How would one theoretically use #scraping from different sites of #events organizers and generate an #icalendar file to easily get notified of events in their city or region for themselves or their community?
This is to avoid using #meta as a source that many rely on for lack of alternatives (that are actually invested).
[#]webscraping #quitmeta
=> More informations about this toot | More toots from dobody@mastodon.design
@dobody very interested in this - mostly the data acquisition part. (imho, once you have the data, generating ways to deliver that -- such as rss feeds, ical, etc should be easy-ish). 📆
i run a @gancio instance as a calendar of local events -- which has many ways to export/follow. however, getting data IN is the hard part. (i just do it manually when i stumble on something. very difficult to get others to add to it at this point. 😭 )
=> More informations about this toot | More toots from Mumonkan@mastodon.online
@Mumonkan @gancio I jist took a detour to see how it would be done and depending on the site that hosts the event data, you can scrape inside specific classes.

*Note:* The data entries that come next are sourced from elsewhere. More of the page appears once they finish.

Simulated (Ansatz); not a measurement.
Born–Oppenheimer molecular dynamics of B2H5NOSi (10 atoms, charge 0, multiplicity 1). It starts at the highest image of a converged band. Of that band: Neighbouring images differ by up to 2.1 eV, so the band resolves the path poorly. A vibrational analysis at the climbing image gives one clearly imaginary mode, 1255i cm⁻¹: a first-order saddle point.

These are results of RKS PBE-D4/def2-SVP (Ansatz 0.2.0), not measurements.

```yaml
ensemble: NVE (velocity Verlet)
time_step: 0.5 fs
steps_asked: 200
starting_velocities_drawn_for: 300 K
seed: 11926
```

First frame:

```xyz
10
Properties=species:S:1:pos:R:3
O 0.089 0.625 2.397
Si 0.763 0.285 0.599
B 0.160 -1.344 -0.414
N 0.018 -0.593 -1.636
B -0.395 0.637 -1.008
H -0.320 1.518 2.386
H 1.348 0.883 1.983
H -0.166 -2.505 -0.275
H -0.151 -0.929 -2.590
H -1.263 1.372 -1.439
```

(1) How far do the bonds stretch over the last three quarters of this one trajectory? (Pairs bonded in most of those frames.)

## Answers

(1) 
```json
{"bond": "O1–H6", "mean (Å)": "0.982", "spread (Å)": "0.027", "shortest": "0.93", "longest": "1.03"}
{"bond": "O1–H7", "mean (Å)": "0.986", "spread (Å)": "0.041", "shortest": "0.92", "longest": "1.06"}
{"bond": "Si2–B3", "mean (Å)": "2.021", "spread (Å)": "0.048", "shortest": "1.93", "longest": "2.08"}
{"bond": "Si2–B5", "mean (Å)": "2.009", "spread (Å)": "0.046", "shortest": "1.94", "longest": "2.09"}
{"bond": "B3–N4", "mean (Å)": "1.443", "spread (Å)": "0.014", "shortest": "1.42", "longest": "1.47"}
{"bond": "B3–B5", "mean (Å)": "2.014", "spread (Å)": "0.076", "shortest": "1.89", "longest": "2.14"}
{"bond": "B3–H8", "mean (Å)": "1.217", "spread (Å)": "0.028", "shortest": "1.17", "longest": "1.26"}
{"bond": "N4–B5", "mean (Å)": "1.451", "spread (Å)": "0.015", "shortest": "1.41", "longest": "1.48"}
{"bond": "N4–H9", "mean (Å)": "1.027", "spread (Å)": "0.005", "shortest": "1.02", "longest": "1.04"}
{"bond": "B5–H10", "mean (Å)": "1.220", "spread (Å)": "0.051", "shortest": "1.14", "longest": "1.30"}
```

But that means... sigh a different scraping config for every new event site added...
Agreed, generating the #icalendar data structure will be the actually easy part
=> More informations about this toot | More toots from dobody@mastodon.design
@dobody facebook (which arguable has decently structured events) allows you to export your own events in ical format. i have a little script i wrote which cleans this up a bit, but it is fairly usable. however, i am not aware of a public url (e.g. all events for a given location) out of facebook.
=> More informations about this toot | More toots from Mumonkan@mastodon.online
@Mumonkan @dobody currently on gancio you can enter events from the website, or importing from ics (only one event at a time), or from the API (https://gancio.org/dev/api#add-a-new-event) or following someone from the fediverse (since the last version in addition to supporting other instances of gancio, you can also import events from wordpress, probably also from mobilizon groups but not tried yet).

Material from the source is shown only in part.